Tuesday, June 2, 2015

HTB rate limiting not quite lining up

I've noticed this off/on with first the WNDR3800, and now the WRT1900AC.  The rates I enter for the sqm_scripts aren't being met, and not, I think, because of CPU load issues, but something about the book-keeping.

Here's a set of tcp_download tests on the WNDR3800, the ingress rate limits are in the legend:

The WNDR holds up linearly until 90Mbps, and then it's clear that everything's come apart.  With the measured "good-put" at an eyeballed 95% of the rate that's setup in the limiter.  This is likely to be expected TCP overhead vs. the raw line bit-rate (which is where the limiter is running).

However, on the WRT1900AC, it's off rather significantly:

Maybe 80% of the target ingress rate?

+Dave Taht suggested I turn off TCP offloads, and it got less linear, worse on the low-end, better on the higher end.

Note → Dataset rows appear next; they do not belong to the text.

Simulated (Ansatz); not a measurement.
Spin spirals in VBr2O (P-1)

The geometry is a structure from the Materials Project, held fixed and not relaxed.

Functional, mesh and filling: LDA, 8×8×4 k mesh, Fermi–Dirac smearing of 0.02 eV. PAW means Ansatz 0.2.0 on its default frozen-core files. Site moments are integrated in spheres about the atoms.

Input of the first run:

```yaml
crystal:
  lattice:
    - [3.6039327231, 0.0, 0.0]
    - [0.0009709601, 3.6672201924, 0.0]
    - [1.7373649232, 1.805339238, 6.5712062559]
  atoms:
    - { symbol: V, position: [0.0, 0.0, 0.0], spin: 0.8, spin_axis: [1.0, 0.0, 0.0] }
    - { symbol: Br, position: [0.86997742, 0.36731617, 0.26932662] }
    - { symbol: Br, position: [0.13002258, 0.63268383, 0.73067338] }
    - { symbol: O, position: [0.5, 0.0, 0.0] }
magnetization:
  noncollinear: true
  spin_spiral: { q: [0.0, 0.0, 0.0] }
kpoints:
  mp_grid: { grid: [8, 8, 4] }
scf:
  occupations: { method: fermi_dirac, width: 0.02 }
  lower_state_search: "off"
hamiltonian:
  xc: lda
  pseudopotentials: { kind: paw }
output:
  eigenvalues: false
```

This is definitely going to take some more testing (and longer test runs) to map out what the issue(s) might be.


Corrections:  This post previously stated that the WNDR3800 was falling short, but after talking with some other people, I think that's likely just the expected overhead of TCP, which becomes a more-obvious difference between the raw line rate and the "good-put" as bandwidths go up (5Mbps is easier to see than 500Kbps).

sqm_scripts: before and after at 160Mbps+

Apparently I've been upgraded.  I did a baseline test today (with sqm off), and saw that the new download rate was up around 160-175Mbps from 120-130.  That's some very impressive over-provisioning from Comcast.

Unfortunately, it also includes some rather unfortunate bufferbloat.  That's a surprising change for the worse, as the service, when initially installed with the same modem, was actually quite good by "retail" standards.  But still awful vs. what it should be.

The ugly (but fast):

Classic bufferbloat.  At idle, the target endpoint is maybe 10-12ms away.  200+ms of latency is pretty awful, and drags the "effective" performance of the service from >150Mbps down to what "feels" like a couple Mbps.

After upping the limits in the sqm, and turning off the tcp stack offloads, I ended up with this:

So, total bandwidth available has dropped to about 140-150Mbps (still more than the 120Mbps the service claims to be).  But latency is basically gone.  fq_codel holds the 5ms target rather nicely.

To make that latency difference more apparent:

200Mbps ingress limit (something is odd with the math on this, clearly)
12Mbps egress limit
ethtool -k eth1 tso off gso off gro off

TCP Offloads: more harm than good

+Dave Taht has been saying for a while that TCP offloads do more harm than good, especially when mixed with fq_codel, and the ingress rate limiter that the sqm_scripts package uses to replace the large inbound buffers in the modem and CMTS with a much smaller buffer (but nearly as fast bandwidth), under the control of the router.

I finally put some numbers on that tonight.

The first dataset (green plots) are without gro, tso, and gso.  The second plots are with those offloads all re-enabled.  So enabling offloads:

1) slows it down
2) increases latency


Yeah, I'm keeping all the offloads turned off (and adjusted my router startup scripts to keep them off each time the simple.qos script runs).